10.6 Compressed Files
Although
storage space and transmission bandwidth are increasingly cheap and
abundant, in many cases you can save such resources, at the expense
of some computational effort, by using compression. Since
computational power grows cheaper and more abundant even faster than
other resources, such as bandwidth, compression's
popularity keeps growing. Python makes it easy for your programs to
support compression by supplying dedicated modules for compression as
part of every Python distribution.
10.6.1 The gzip Module
The gzip module lets
you read and write files compatible with those handled by the
powerful GNU compression programs gzip and
gunzip. The GNU programs support several
compression formats, but module gzip supports only
the highly effective native gzip format,
normally denoted by appending the extension .gz
to a filename. Module gzip supplies the
GzipFile class and an open
factory function.
class GzipFile(filename=None,mode=None,compresslevel=9,
fileobj=None)
|
|
Creates and returns a file-like object f
that wraps the file or file-like object
fileobj. f
supplies all methods of built-in file objects except
seek and tell. Thus,
f is not seekable: you can only access
f sequentially, whether for reading or
writing. When fileobj is
None, filename must be
a string that names a file: GzipFile opens that
file with the given mode (by default,
'rb'), and f wraps the
resulting file object. mode should be one
of 'ab', 'rb',
'wb', or None. If
mode is None,
f uses the mode of
fileobj if it is able to find out the
mode; otherwise it uses 'rb'. If
filename is None,
f uses the filename of
fileobj if able to find out the name;
otherwise it uses ''.
compresslevel is an integer between
1 and 9: 1
requests modest compression but fast operation, and
9 requests the best compression feasible, even if
that requires more computation.
File-like object f generally delegates all
methods to the underlying file-like object
fileobj, transparently accounting for
compression as needed. However, f does not
allow non-sequential access, so f does not
supply methods seek and tell.
Moreover, calling
f.close does
not close fileobj
when f was created with an argument
fileobj that is not
None. This behavior of
f.close is very
important when fileobj is an instance of
StringIO.StringIO, since it means you can call
fileobj.getvalue after
f.close to get the
compressed data as a string. This behavior also means that you have
to call fileobj.close
explicitly after calling
f.close.
open(filename,mode='rb',compresslevel=9)
|
|
Like
GzipFile(filename,mode,compresslevel),
but filename is mandatory and there is no
provision for passing an already opened
fileobj.
Say that you have some function
f(x)
that writes data to a text file object x,
typically by calling
x.write and/or
x.writelines. Getting
f to write data to a
gzip-compressed text file instead is easy:
import gzip
underlying_file = open('x.txt.gz', 'wb')
compressing_wrapper = gzip.GzipFile(fileobj=underlying_file, mode='wt')
f(compressing_wrapper)
compressing_wrapper.close( )
underlying_file.close( )
This example opens the underlying binary file
x.txt.gz and explicitly wraps it with
gzip.GzipFile, and thus, at the end, we need to
close each object separately. This is necessary because we want to
use two different modes: the underlying file must be opened in binary
mode (any translation of line endings would produce an invalid
compressed file), but the compressing wrapper must be opened in text
mode because we want the implicit translation of
os.linesep to \n. Reading back
a compressed text file, for example to display it on standard output,
is similar:
import gzip, xreadlines
underlying_file = open('x.txt.gz', 'rb')
uncompressing_wrapper = gzip.GzipFile(fileobj= underlying_file, mode='rt')
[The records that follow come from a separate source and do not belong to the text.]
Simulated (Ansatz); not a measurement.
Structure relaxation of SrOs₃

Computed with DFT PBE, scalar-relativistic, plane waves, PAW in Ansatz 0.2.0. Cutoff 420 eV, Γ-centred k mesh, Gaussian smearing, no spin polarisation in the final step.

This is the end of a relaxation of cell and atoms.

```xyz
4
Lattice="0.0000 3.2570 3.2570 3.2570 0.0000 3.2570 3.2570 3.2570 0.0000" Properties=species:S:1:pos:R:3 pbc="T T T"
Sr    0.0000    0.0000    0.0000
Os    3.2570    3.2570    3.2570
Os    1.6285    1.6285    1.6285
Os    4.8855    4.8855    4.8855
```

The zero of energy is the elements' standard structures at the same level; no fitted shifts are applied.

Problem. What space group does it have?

for line in xreadlines.xreadlines(uncompressing_wrapper):
print line,
uncompressing_wrapper.close( )
underlying_file.close( )
This example uses module xreadlines, covered
earlier in this chapter, because GzipFile objects
(at least up to Python 2.2) are not iterable like true file objects,
nor do they supply an xreadlines method.
GzipFile objects do supply a
readlines method that closely emulates that of
true file objects, and therefore module xreadlines
is able to produce a lazy sequence that wraps a
GzipFile object and lets us iterate on the
GzipFile object's lines.
10.6.2 The zipfile Module
The zipfile module
lets you read and write ZIP files (i.e., archive files compatible
with those handled by popular compression programs
zip and unzip,
pkzip and pkunzip,
WinZip, and so on). Detailed information on the
formats and capabilities of ZIP files can be found at http://www.pkware.com/appnote.html and
http://www.info-zip.org/pub/infozip/. You
need to study this detailed information in order to perform advanced
ZIP file handing with module
zipfile.
Module zipfile can't handle ZIP
files with appended comments, multidisk ZIP files, or
.zip archive members using compression types
besides the usual ones, known as stored (when a file is copied to the
archive without compression) and deflated (when a file is compressed
using the ZIP format's default algorithm). For
invalid .zip file errors, functions of module
zipfile raise exceptions that are instances of
exception class zipefile.error. Module
zipfile supplies the following classes and
functions.
Returns True if the file named by string
filename appears to be a valid ZIP file,
judging by the first few bytes of the file; otherwise returns
False.
class ZipInfo(filename='NoName',date_time=(1980,1,1,0,0,0))
|
|
Methods getinfo and infolist of
ZipFile instances return instances of
ZipInfo to supply information about members of the
archive. The most useful attributes supplied by a
ZipInfo instance z are:
- comment
-
A string that is a comment on the archive member
- compress_size
-
Size in bytes of the compressed data for the archive member
- compress_type
-
An integer code recording the type of compression of the archive
member
- date_time
-
A tuple with 6 integers recording the time of last modification to
the file: the items are year, month, day (1 and
up), hour, minute, second (0 and up)
- file_size
-
Size in bytes of the uncompressed data for the archive member
- filename
-
Name of the file in the archive
class ZipFile(filename,mode='r',compression=zipfile.ZIP_STORED)
|
|
Opens a ZIP file named by string filename.
mode can be 'r', to
read an existing ZIP file; 'w', to write a new ZIP
file or truncate and rewrite an existing one; or
'a', to append to an existing file.
When mode is 'a',
filename can name either an existing ZIP
file (in which case new members are added to the existing archive) or
an existing non-ZIP file. In the latter case, a new ZIP file-like
archive is created and appended to the existing file. The main
purpose of this latter case is to let you build a self-unpacking
.exe file (i.e., a Windows executable file that
unpacks itself when run). The existing file must then be a fresh copy
of an unpacking .exe prefix, as supplied by
www.info-zip.org or by other
purveyors of ZIP file compression tools.
compression is an integer code that can be
either of two attributes of module zipfile.
zipfile.ZIP_STORED requests that the archive use
no compression, and zipfile.ZIP_DEFLATED requests
that the archive use the deflation mode of
compression (i.e., the most usual and effective compression approach
used in .zip files).
A ZipFile instance z
supplies the following methods.
Closes archive file
z. Make sure the close
method is called, or else an incomplete and unusable ZIP file might
be left on disk. Such mandatory finalization is generally best
performed with a try/finally
statement, as covered in Chapter 6.
Returns a ZipInfo instance that supplies
information about the archive member named by string
name.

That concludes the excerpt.